As guardian, the father is entitled to hold the passports of the children. They cannot travel out of the UAE without his written consent. However, a judge in the UAE may overrule his refusal to consent. Once in the UAE, travel or relocation requires the express consent of the guardian and overruling that would only take place in the most exceptional of circumstances. The parties may give prior consent, in the form of continuing approval, to the other party, to travel out of the UAE with the children. A travel ban can be sought but is not automatic. The child’s rights should have priority over the right of the parent.
I note that Dubai is said to be less conservative than Abu Dhabi, but there are potential issues, according to Mr Edge, if the mother were, for example, to re-marry or was considered to be not a fit and proper person to exercise her custodianship.
The UAE is not a party to the Hague Convention, and so foreign family court orders are not recognised under the Convention. Their courts will not accept that, in the case of a child retained in the UAE, the courts of the country in which there is habitual residence should be the sole court to determine the child’s future.
Mr Edge is clear at para.52 that no order or judgment of a foreign court in a family matter will be recognised or enforced in the UAE court. This means that the potential for recent changes still remains unclear. There is no equivalent to mirror orders in the UAE, which is what both parties agree here, would be necessary for travel to India in due course.
Therefore, the recommended best course by Mr Edge is for the parties to submit an agreement to the UAE court for confirmation, so that it can be enforceable there, and the provisions of the foreign court order could be incorporated into an agreed document. This, of course, as Mr Edge points out, relies upon the integrity of the parties and the English court’s willingness to accept that all will comply with the agreement. Problems may occur if there is a change of circumstances from the agreement. Irrevocable clauses are important, such as consent to reside in the foreign state, and also that previous behaviour, or indeed alleged behaviour, cannot be raised in future. I would suggest that this is what should apply here. It is important in my judgment that there is no ex post facto attempt to litigate the features which caused disagreement between the parties leading to this hearing. If all is tied up and clear in an agreement embodied in a court order, it should be difficult for either party to undo those provisions.
Mr Edge identifies potential problems at para.67. In this current situation, I am going to endorse contact in Dubai, but only if sufficient safeguards are firstly put in place. The parties will be tasked with ensuring that these are appropriately drafted, and indeed that the spirit and nature of the arrangements are adhered to. I am expecting both parents, but especially the father, to accept the “new normal” here, as I would call it, which is that the children’s base is now in England. If the parties register an agreement with the court in Dubai as to what is to happen, and if the agreement clearly provides for relocation, then Mr Edge would expect the courts in the UAE to enforce this and, by extension, a return after a contact period.

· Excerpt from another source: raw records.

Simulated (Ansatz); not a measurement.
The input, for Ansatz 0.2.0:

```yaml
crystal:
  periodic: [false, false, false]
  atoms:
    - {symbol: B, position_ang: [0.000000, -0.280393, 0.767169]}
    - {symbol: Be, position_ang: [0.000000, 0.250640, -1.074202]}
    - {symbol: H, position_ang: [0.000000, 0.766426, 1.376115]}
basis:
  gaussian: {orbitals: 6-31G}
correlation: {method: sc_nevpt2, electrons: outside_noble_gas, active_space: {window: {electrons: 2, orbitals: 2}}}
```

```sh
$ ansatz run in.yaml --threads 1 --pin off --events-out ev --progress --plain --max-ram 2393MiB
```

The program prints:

Mr Turner relies upon para.73 with regard to the current agreement embodied in the Dubai order, which was of course read out in the Dubai court. Only the provisions of the Arabic text would be relevant, Mr Edge says, to the Dubai court if there was a dispute as to its provisions. Mr Edge remarks that the bilingual document produced is probably an earlier draft. The use of the word “by” is odd in his view but seems an accurate translation.
At para.78, Mr Edge indicates what action Father could take against Mother in respect of the removal. I consider it vital that Father promises in writing not to invoke a travel ban and also not to take any action in respect of what he perceives as past wrongs by Mother, either in specific or general terms.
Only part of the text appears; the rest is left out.